The southern perspective

According to the 2011 India Census, approximately 31 per cent of all Indians now live in an urban setting. South India, however, demonstrates the greatest movement twoards urbanisation, where with the exception of Andhra Pradesh all states claim that more than 35 per cent of their population is urban. In Tamil Nadu alone, 48 per cent of people live in urban areas.

... media reports and research allude to the notion that South Indian cities have handled urbanisation more successfully than their northern counterparts. Is this indeed the case? And if so, why?

Economically, southern states also claim India's fastest growth: in the 2007-08 period, Andhra Pradesh, Karnataka and Kerala all had higher economic growth rates than the yearly national average: 10.6%, 12.9% and 10.4% respectively. The factors that fueled this growth are in no small part due to the flow of international business into the country as India became the world's IT king and services emporium. This global economic influx has faciliated the formation of metropolitan hubs, with particular concentration in the south.

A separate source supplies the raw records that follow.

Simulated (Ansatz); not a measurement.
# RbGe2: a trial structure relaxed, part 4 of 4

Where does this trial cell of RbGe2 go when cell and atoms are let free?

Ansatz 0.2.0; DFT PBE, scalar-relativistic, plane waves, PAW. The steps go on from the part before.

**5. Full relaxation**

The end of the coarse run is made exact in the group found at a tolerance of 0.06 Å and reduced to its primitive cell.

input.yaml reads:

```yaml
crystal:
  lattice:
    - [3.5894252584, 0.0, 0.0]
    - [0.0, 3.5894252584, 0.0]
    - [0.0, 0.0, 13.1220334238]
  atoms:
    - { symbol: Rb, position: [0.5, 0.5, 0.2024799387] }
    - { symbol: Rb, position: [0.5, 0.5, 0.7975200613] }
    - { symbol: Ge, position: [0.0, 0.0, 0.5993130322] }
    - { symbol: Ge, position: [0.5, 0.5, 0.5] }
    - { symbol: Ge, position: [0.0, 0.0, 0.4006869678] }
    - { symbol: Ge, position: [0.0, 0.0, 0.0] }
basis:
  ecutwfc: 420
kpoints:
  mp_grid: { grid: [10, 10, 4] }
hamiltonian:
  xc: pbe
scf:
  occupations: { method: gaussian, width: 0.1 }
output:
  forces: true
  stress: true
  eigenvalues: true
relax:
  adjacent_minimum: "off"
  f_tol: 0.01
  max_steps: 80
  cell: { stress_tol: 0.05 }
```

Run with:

Hubs in the south such as Bangalore and Chennai have benefitted from better city planning historically due to their important positions as economic or military centres. It can be argued that India's south has been better prepared for urbanisation because of its exposure to global influences via international commerce and trade on its shores.

India's Silicon Valley

In many ways the southern city of Bangalore exemplifies the South Indian urbanisation success story. The capital of Karnataka, and the country's third-most populous local government area with nearly 5.44 million inhabitants, Bangalore is the IT hub of India, which economics columnist Rupa Subramanya Dehejia touted as "the city that globalization built".

The city's meteoric rise results directly from India's economic reforms 20 years ago that opened the country to the world. One-third of India's total exports consist of IT and outsourcing services, of which one-third comes from Bangalore directly. In the 1998-2005 period, real income increased by 73 per cent, considerably higher than the national average. In 1998 Bangalore's average real income was 24 per cent higher than the country's; last year it was greater by 70 per cent.

Aside from Bangalore's recent economic successes, the city has a long history of exposure to globalisation and technology. The original town was founded in 1537 as a mud fort, and incorporated into India's British rule with the establishment of the Bangalore Cantonment in 1831. The town's modernity was promoted by the introduction of the telegraph and the construction of a direct railway connection to the city of Madras in 1864. As economist Narendra Pani wrote in the scholarly publication Habitat International, 'the Cantonment's identity was that of a service oriented economy with a large English speaking population that had access to education.' And in the post-independence era, Bangalore was the centre of a globalised garment industry before its progress towards IT.

However impressive its history, Bangalore is confronting the same social and infrastructure problems common to other Indian cities. Over the last 64 years, certain basic services and infrastructure have been built to meet the needs of a modern city, for example through the Bangalore Water Supply and Sewerage Board and the Bangalore Metropolitan Transport. But Bangalore's roads were not well-developed to accommodate car traffic. The city's road network exceeds 2,900 kilometres, but with vehicular traffic growing at an average of eight per cent per year, the city is struggling to keep up, much as it is struggling with migration.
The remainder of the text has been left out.